Holding a poster with pictures of recently slain African Americans, including Michael Brown and Eric Garner, West Side teens hosted a press conference Dec. 5 to voice their concerns over the recent violence seen nationwide and in Austin.
About a dozen students at Banner Academy, 819 N. Leamington, spoke out against the rash of gun violence and police mistreatment they said affects their lives on a daily basis.
“I am proud to be an African American, not so proud yet to be an American,” said senior Malik Coleman, 18, president of Banner’s Student Council.
The high schoolers asked their peers to “put the guns down” and that more resources be put into creating jobs in the community as a way to get people off the street. The threat of violence has become so bad that some young people have dreams in which they are killed in the streets while trying to provide a future for themselves, said senior Letara Jones, 17, vice president of the Student Council.
“I talk to them to get them to have a positive mindset and not do the things other people do, as in selling drugs and other negative things,” Letara said of her peers.

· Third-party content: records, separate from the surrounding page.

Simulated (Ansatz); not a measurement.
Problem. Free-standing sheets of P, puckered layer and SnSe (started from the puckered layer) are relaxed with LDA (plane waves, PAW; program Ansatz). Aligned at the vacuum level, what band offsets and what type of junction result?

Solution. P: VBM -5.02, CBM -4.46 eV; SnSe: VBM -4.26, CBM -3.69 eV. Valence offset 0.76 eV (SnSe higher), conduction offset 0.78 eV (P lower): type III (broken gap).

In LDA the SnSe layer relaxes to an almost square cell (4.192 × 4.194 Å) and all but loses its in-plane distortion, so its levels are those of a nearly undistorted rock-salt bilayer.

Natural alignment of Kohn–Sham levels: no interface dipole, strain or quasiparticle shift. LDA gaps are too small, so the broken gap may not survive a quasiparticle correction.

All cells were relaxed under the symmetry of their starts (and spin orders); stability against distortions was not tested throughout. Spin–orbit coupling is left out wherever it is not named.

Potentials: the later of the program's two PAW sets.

Banner students organized the press conference after they heard the news of 17-year-old Austin resident Demond Avant’s death. He was fatally shot the night of Wednesday Dec. 3 while standing on the sidewalk in the 600 block of North Mayfield Avenue.
Two men have been charged in Demond’s death, according to the Chicago Sun-Times.
State Rep. La Shawn Ford (8th) was on hand to offer support and solutions to the young people. Ford praised the students for having the courage and drive to stand up and challenge each other to help create a better environment for themselves.
The community, he added, must also begin to have better relationships with law enforcement for those hopes to be realized. To that end, Ford said it’s likely the General Assembly will draft legislation mandating sensitivity training for police officers as one of its highest priorities in the upcoming session.
“It’s tough for policemen to come into a neighborhood; they really don’t understand the culture, and they have to police,” Ford said. “That’s a problem. It’s not their fault they’re policing in an area where they don’t have an understanding of the culture.”
The students said they were tired of the negative image of violence often portrayed about the city’s West Side. Others well beyond Chicago refer to the city by the unflattering nickname “Chi-raq,” Coleman said.
But the students stressed that they don’t see themselves in that light.
“I think Chicago is for winners, and everyone standing here are winners,” said senior Asante Parker, 17. “We believe in something, and we stand for something. Everybody isn’t so bad. I just want us to stop the violence.”